A recent article by Frances Percival (which appeared in the UK publication, The World of Fine Wine), identifies two different types of luxury items. One he calls the “checklist or filet mignon” version: high profile brands or items with features that conjure up sensations or tastes traditionally associated with wealth and comfort – like soft leather or tender meat. The other he identifies as the “luxury of expertise” – where the curated narrative counts for more than the experience. “Checklist luxury” is dominated by the big brands, whose objects of “craft” (once so rare) can now be made in high volumes. Accordingly the super-rich who seek something more exclusive find themselves drawn towards the expertise or narrative version. In Percival’s example, it is not the tenderness of the meat which conveys the sense of luxury, “but rather the manner of its growth and preparation. In London, New York or Copenhagen, dropping several hundred dollars a head on dinner will quite likely yield a meal composed almost entirely of vegetables..(where)…integrity of agriculture and uniqueness are the key concepts; in place of a checklist of simple attributes, we are instead invited to taste a full narrative of the dish and its ingredients from their inception.”
Percival’s metaphor offers an easy way of understanding the dual worlds of Cape wine. For the old style luxury you need look no further than the opulent reds and richly oaked whites which dominate the top end of the wine lists in the country’s trendy eateries. For the narrative examples, you have to seek out the small batch artisanal wines made by craft producers, often from tiny blocks of old vines, and mostly without any evidence of new oak to provide a clue as to the cost of the product.
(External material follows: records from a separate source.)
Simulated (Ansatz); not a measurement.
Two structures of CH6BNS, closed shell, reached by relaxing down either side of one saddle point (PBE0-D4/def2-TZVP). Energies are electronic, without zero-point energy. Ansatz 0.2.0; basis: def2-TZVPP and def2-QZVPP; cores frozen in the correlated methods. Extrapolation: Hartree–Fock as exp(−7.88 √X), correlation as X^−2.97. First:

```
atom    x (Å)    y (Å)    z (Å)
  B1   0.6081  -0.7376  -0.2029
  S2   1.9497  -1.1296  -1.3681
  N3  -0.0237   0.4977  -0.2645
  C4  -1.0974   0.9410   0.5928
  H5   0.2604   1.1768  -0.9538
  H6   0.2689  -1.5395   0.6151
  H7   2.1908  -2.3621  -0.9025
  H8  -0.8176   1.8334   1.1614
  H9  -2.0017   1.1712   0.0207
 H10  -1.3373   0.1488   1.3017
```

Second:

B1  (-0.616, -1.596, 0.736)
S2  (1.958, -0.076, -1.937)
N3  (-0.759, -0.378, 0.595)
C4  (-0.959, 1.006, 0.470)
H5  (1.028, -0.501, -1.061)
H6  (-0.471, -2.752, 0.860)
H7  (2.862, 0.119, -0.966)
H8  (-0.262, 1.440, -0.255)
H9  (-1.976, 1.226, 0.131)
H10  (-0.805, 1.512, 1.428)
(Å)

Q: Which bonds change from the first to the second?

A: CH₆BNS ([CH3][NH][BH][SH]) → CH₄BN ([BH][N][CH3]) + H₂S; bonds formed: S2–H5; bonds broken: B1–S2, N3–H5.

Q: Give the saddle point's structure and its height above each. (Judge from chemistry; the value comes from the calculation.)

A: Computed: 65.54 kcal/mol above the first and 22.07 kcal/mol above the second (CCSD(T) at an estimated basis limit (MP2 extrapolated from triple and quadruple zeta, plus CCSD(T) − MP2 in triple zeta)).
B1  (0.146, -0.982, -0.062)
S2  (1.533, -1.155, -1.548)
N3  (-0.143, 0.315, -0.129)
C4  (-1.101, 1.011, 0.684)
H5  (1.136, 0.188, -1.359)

Well-heeled consumers, unconstrained by serious budgetary considerations, buy items which gratify their self-image: they identify with the marketing message the producer has attached to the item – brand of car, gin, whisky – but also with the category of product – hand-made, imported, artisanal (“I don’t drink ‘industrial’ beer” etc). Mostly they are able to confirm the wisdom of their choice simply by looking at what they’ve bought. But what if there isn’t much to help distinguish between the luxury and the non-luxury version, between the craft wine and the thoughtfully made, unflamboyant commercial example? While such consumers may acknowledge that it’s not about the flavour, but about the narrative, producers and vendors of these products recognise that there often isn’t enough of a perceptible difference to justify the price differential. (This, by the way, I suspect is why they never submit their single barrel, hand bottled treasures to a blind tasting environment.) They concede, if only implicitly, that without the back story, there’s little to distinguish the painstakingly produced collectable examples from the equally unflashy, industrial wines produced with all the 21st century technical tricks at the cellarmaster’s disposal.
Of course this cuts both ways. The elements which once defined luxury in the checklist sense of the word are also subject to the same sleights of hand. Just because leather is soft doesn’t mean that it’s good. In the same way, just because a wine has perfect fruit intensity and a creamy mouthfeel doesn’t mean that it wasn’t also a winemaker’s con job, produced using tannin powders and rendered savoury by strategic alcohol removal.
It’s too easy to fall back on the old caveat emptor adage and leaves things there, but this means inviting consumers to institutionalise self-delusion. There’s an apparently true story of the parvenu host who ordered the most expensive red on a Michelin-starred restaurant’s wine list. When the bottle was brought – decanted – to the table, he challenged the sommelier with “how do I know it’s the same bottle you showed me (sealed) earlier?” The somm is reputed to have responded (presumably the last thing he said before being fired) “Well, sir, if you can’t tell the difference, it doesn’t matter anyway.”